The newly signed “debt relief” Bill could stimulate the economy in the short term, but cause a massive debt crunch in the long term, according to an expert.
President Cyril Ramaphosa signed into law the controversial National Credit Amendment Bill, which essentially would freeze the debt of qualifying low-income debtors – partially or fully – for up to 24 months.
The Bill was signed despite warnings from industry players in the financial sector that debt relief would see banks making it more difficult for low-income workers to access credit.
Economist Peter Baur said the Bill was enacting the freezing of assets for the lenders and posed a major risk to those assets and to those who temporarily benefitted from debt relief.

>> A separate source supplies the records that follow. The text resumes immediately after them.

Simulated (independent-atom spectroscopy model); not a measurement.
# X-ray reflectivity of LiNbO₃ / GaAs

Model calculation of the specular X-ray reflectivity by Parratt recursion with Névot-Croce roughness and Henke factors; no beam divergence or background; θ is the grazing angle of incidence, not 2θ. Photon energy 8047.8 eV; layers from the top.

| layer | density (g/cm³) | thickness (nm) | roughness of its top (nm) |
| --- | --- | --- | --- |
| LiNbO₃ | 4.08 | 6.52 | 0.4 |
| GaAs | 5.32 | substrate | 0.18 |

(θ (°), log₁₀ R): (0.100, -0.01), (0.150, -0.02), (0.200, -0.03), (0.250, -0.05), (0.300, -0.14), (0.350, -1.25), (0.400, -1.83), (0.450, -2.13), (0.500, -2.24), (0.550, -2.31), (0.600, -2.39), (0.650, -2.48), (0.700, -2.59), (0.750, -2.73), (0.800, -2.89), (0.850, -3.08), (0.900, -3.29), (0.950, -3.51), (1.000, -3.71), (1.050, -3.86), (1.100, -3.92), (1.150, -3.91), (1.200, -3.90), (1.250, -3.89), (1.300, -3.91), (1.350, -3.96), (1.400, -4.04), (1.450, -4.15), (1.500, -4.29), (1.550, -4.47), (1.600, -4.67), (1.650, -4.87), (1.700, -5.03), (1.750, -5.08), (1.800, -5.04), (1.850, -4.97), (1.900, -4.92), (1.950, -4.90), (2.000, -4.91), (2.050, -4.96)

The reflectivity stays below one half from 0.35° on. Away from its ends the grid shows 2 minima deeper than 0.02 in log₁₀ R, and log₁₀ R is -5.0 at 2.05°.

The Bill provided for the possibility of the debt being completely wiped out, should the debtor’s financial situation worsen or not improve after the relief period.
“If, for instance, a bank has a R100 million owed to them, that debt is seen as an asset – and if the government says people can stop paying their debt for up to two years, that asset will be seen as a bad asset.
“And after that two years, there is no guarantee one’s work environment will have changed. You might be unemployed.”
The criteria for this relief included an unsecured debt of more than R50,000 and where a person earned R7,500 or less per month.
Depending on whether government underwrote this debt, which would protect the market, this Bill could also see the cost of loans increasing, Baur said.
Because those who benefitted from the Bill would essentially have a higher income as a result of the debt relief, this would lead to more buying power, stimulating the economy, which Baur described as a short-term crowding-out effect.
He warned, however, that it came with long-term uncertainty.
It also posed the risk of international credit ratings agencies recognising an increase in uncertainty because the majority of the labour force in South Africa met the income criterion of no more than R7,500 a month.